“Is craft beer burning out?” asks the very perceptive Burnt Out Beer Guy, also known as Darren Packman, in an article on his self-named blog. Beer craft is getting left behind as brewers race to put out new variations of the same thing every couple weeks to keep up with the demand for the new, instead of refining what they have to make it even better.
He blames the upcoming flame-out on the demand for something new every week by the “App-drinking” crowd and the brewers who “because of their relentless drive to recreate beer…have inadvertently spawned a consumer culture where beer doesn’t necessarily need to be great anymore”.
Tough, harsh words in the era of plenty but a nice antidote to “IPAs so cloudy they look like radioactive pond water, double mocha-wocha choco-vanilla fudgy wudgy pastry stouts, DDH fruit smoothies (that’s Double Dry Hopped for the uninitiated) and salty goses that taste like gym instructor sweat”.
He calls out the need for a brewery to have multiple versions of every style, “many of which taste pretty much the same because they really are the same. Just add another kilo or two of dry hops and you get two beers from one. There’s simply no time left over these days to refine. It’s corner-cutting, sloppy but inevitable as brewers come under increasing pressure to conjure up something different every week”.
The solution: “…we can all slow down a bit, smell the hops and enjoy being in the ‘beer and now’ once in a while.” It’s a good, entertaining read by Packman so take a look.
Post-snob era
Once you have finished reading Packman’s take on the state of the craft, take a look at Vinepair’s article by Tara Nurin who backs up his argument by noting that craft drinkers have started sneaking in some Miller Lites and Bud Light beers.
Here in Belgium that would be the equivalent of buying a case of Maes or Jupiler, which I admit I occasionally do to clear the palate of all those craft beer! Sometimes I just want something simple and clean and refreshing.
Blogger Tierney Pomone calls such people “recovering beer snobs”. Nurin notes “recovered beer snobs, also known as ‘geeks’ or ‘nerds’, are generally Gen Xers who’ve spent years swirling and sniffing taster-sized samples, waiting in line for Heady Topper, and posting pictures of their beer hauls. They’ve gone through a lupulin threshold shift that carried them from IPAs to 100-IBU imperial IPAs, and then on to sours because their palates had basically grown numb to anything that didn’t blow it to pieces”.

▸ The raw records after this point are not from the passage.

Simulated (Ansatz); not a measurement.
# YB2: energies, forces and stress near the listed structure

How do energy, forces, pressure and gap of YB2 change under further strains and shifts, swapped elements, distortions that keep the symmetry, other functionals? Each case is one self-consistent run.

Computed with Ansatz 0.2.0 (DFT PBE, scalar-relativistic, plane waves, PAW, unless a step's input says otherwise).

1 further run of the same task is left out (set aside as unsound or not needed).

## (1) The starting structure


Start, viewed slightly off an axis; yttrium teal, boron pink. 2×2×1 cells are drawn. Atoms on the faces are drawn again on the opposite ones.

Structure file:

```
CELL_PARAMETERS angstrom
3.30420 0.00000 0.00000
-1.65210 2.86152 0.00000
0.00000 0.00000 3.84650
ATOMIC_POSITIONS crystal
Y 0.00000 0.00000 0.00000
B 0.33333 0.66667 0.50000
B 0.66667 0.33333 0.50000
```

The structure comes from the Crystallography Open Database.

Palate fatigue is a real trend says Nurin, with breweries now moving to making lighter styles. Sales figures in the US indicate that pilsners, blonde ales and wheat beers are gaining market share, though IPA remains overwhelmingly dominant.
I think the import of both articles is: stop the race to record on Untappd and go back to enjoying beer as a simple pleasure. Don’t stop the craft, but allow it to blossom. Take time to enjoy a sip, rather than get through the beer list. Hmm. What a beer idiot thing to do!